Tuesday, September 30, 2014

Drat...

Went in today to put the MiteAway strips on the top bars of the bottom of the two brood boxes. I also took the feeder off and wanted to put the super back on with the emptied frames so that the the bees could take the leftover honey off of them.

And when I opened it up, I found very very few bees in the box. The top box was practically empty. The honey in the feeder was about half gone, and while there were a few bees up there, there weren't that many. It was a shock given how many bees there were earlier this month.

Nearly all the bees in the bottom box were between three frames on the southwest side of the bottom brood box. There weren't that many of them, but they all looked healthy, and while some had mites on them, there weren't any of the crippled wingless ones. There were bees going in and coming out of the hive, at a pretty good rate, which is partially why I was so surprised to find so few bees in the box.

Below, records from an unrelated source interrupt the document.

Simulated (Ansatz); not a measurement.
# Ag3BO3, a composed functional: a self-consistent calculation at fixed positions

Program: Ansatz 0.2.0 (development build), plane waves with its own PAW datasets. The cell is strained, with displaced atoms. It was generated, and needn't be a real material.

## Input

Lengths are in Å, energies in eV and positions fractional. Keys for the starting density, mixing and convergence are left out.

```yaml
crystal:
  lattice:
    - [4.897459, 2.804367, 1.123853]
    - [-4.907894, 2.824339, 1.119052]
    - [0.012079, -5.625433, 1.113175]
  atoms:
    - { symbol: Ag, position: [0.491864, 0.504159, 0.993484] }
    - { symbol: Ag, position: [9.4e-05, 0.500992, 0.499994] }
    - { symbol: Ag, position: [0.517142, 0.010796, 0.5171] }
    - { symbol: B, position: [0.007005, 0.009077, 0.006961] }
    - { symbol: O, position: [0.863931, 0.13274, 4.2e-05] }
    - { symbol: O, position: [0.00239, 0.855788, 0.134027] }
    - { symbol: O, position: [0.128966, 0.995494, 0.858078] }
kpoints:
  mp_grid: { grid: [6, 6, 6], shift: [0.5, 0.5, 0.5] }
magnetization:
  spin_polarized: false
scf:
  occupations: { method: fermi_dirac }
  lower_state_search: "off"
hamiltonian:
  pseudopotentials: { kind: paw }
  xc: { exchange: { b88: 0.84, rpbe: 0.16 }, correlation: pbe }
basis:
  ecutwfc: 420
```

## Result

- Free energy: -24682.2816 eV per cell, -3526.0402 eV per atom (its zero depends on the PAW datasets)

When I removed the sticky board on the bottom, there was a lot of wax flakes, a lot of bee heads, and a couple of hive beetles (sighs). That isn't good, either. I suspect that the really strong wasp and hornet nests nearby took their toll on the girls, as the wasps pretty much bite their heads off.

I'd been seeing some sign of pesticide die off, as nearly every morning there were a handful of the girls on their backs, feebly waving their legs in the air on the entrance board. On cold mornings there were a lot more dead than on relatively warm mornings. I wonder if they'd brought back some poisoned pollen? I don't know.

The boxes were also pretty heavy, still, so there was honey in the frames the bees had.  A number of the local keepers have experienced starving because August and September were far colder and rainier than the local flora is used to having, so they haven't been producing as much nectar. So they've been feeding at a pretty good clip. So they weren't dying off simply because I wasn't good about feeding them... there's just something else going on, and I'm kind of sad to see it.

I left the open mesh bottom board on because of the mites, to get rid of them, but maybe the ventilation is too much and it was too cold for them? Anyway, there seem to be a myriad of possible reasons, and no real way of sorting them all out.  So I just put the strips on for the ladies that were left, and if I get their mite problem taken care of, and reduce them to a single, well-honeyed brood box, it might give them a little more of a chance. But this winter really looks like it's going to be a harsh one, so I don't give them much of a chance with such small numbers before even getting into winter.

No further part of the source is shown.